Lyn Horton
Repression, Reform and Resilience: a history of the Cascades Female Factory
Edited by Alison Alexander
Published by Convict Women’s Press Inc.
WHEN: SUNDAY 23 October 2016, at 10.00am
WHERE: Female Convicts Research Centre seminar, Town Hall, Hobart, Tasmania
Launched by Professor the Honourable Kate Warner, Governor of Tasmania
The latest publication from Convict Women’s Press Inc. will be launched on October 23rd, 2016 by the Governor of Tasmania, Professor the Honourable Kate Warner at the Female Convicts Research Centre seminar, Town Hall, Hobart.
Repression, Reform and Resilience: a history of the Cascades Female Factory tells the story of the Cascades site: its beginnings as a whiskey distillery, through its grim time as a prison for female convicts, then as an institution for poor and unfortunate people ranging from orphans to lunatics and the elderly. From 1905 it was used for activities such as tennis and making aloe boxes and wine, but from 1977 the crumbling ruins were protected and restored. Today the Female Factory is a World Heritage site, popular with tourists and greatly prized for its historic importance.
Repression, Reform and Resilience: a history of the Cascades Female Factory is compiled by Female Convicts Research Centre members and edited by Alison Alexander.
There will be photo opportunities with the editors and some of the authors.
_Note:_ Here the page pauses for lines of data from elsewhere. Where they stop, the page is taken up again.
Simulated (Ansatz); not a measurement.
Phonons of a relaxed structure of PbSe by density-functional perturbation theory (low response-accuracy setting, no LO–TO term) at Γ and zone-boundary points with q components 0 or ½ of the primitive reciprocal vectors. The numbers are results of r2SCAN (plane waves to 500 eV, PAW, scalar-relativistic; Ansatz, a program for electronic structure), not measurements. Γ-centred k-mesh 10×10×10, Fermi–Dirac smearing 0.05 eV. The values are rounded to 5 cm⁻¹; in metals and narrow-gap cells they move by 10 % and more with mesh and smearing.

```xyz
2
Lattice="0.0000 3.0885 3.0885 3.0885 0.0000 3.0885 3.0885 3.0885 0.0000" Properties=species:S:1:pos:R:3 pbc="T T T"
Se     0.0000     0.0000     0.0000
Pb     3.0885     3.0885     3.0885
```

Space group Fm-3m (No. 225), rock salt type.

For more information: http://www.convictwomenspress.com.au/
Extract …
“When Mary Ann Goodson arrived on the Tasmania, she wasn’t the first of the Goodson clan to be transported to Van Diemen’s Land. Her husband got fourteen years for stealing oats. Her son got ten years for stealing eight loaves of bread. Hiding 9½ yards of stolen cotton under their floor earned Mary Ann ten years, while her daughter was spared.
Mary Ann and the children’s crime spree happened just as her husband’s sentence was ending. Was it a plan to reunite? When Mary Anne arrived at the Cascades she probably wondered whether the plan was sound. Her husband was free but mother and son were just beginning ten-year sentences and two children were left behind, all alone.
In 1846, ten-month-old John Goodson died in the Dynnyrne nursery, where pregnant Cascades convicts were sent to give birth and where those babies spent their early lives. With Mary Ann the only Goodson convict in Cascades at the time and James a free man but living near Launceston, it seems likely that Mary Ann gave birth to another man’s child.
The entire family eventually reunited in Launceston, probably 25 years since they had last been together.”